Team
Supervisor
Mr. Biswajith A.K. Dissanayake
biswajithd@eng.pdn.ac.lkContents
Abstract
The rapid evolution of cyber-attacks such as zero-day exploits and sophisticated application-layer attacks like SQL injection, XSS, command injection, and enhanced DDoS attacks exposes considerable drawbacks of traditional intrusion detection systems. In this work, we propose a Hierarchical Hybrid Framework for server-side intrusion detection that overcomes these issues with a fully parallel two-stream approach. Our approach analyses 22 network-layer features and 19 application-layer features (41 total), selected using Random Forest importance, SHAP values, mutual information, and correlation. The framework includes a three-layer cascade:
LightGBM for Network Stream (98% accuracy), XGBoost for Application Stream (84.55% accuracy)
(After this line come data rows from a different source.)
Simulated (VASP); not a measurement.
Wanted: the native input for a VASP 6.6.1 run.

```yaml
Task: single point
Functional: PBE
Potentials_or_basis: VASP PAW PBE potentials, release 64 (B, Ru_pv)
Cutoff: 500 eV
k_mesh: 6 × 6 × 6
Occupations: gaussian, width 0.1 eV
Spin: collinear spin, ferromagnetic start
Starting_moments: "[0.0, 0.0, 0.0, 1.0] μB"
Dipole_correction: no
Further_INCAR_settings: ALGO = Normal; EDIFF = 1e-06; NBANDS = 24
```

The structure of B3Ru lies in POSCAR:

Threshold-based classifier (confidence ≥ 0.7, F1 = 0.87, false-alarm rate < 5%)
XGBoost with 97% accuracy (Network) and 74.23% (Application)
Evaluated on the balanced CSE-CIC-IDS2018 dataset (4,122,352 benign and 2,748,235 malicious packets), the pipeline achieved an overall accuracy of 97.8% with a macro F1-Score of 0.91. In real-time tests the model achieved 100% attack detection with a false positive rate below 4%.
Problem Statement
Despite major improvements in machine-learning-based IDS, most present-day solutions handle network and application layers sequentially or in isolation. This enables advanced application-layer attacks (obfuscated SQL Injection, Cross-Site Scripting, Command Injection, and Business Logic Abuse) to go undetected because they appear perfectly normal at the network level.
Sequential Processing
Network and application layers analysed in isolation, allowing cross-layer attacks to evade detection.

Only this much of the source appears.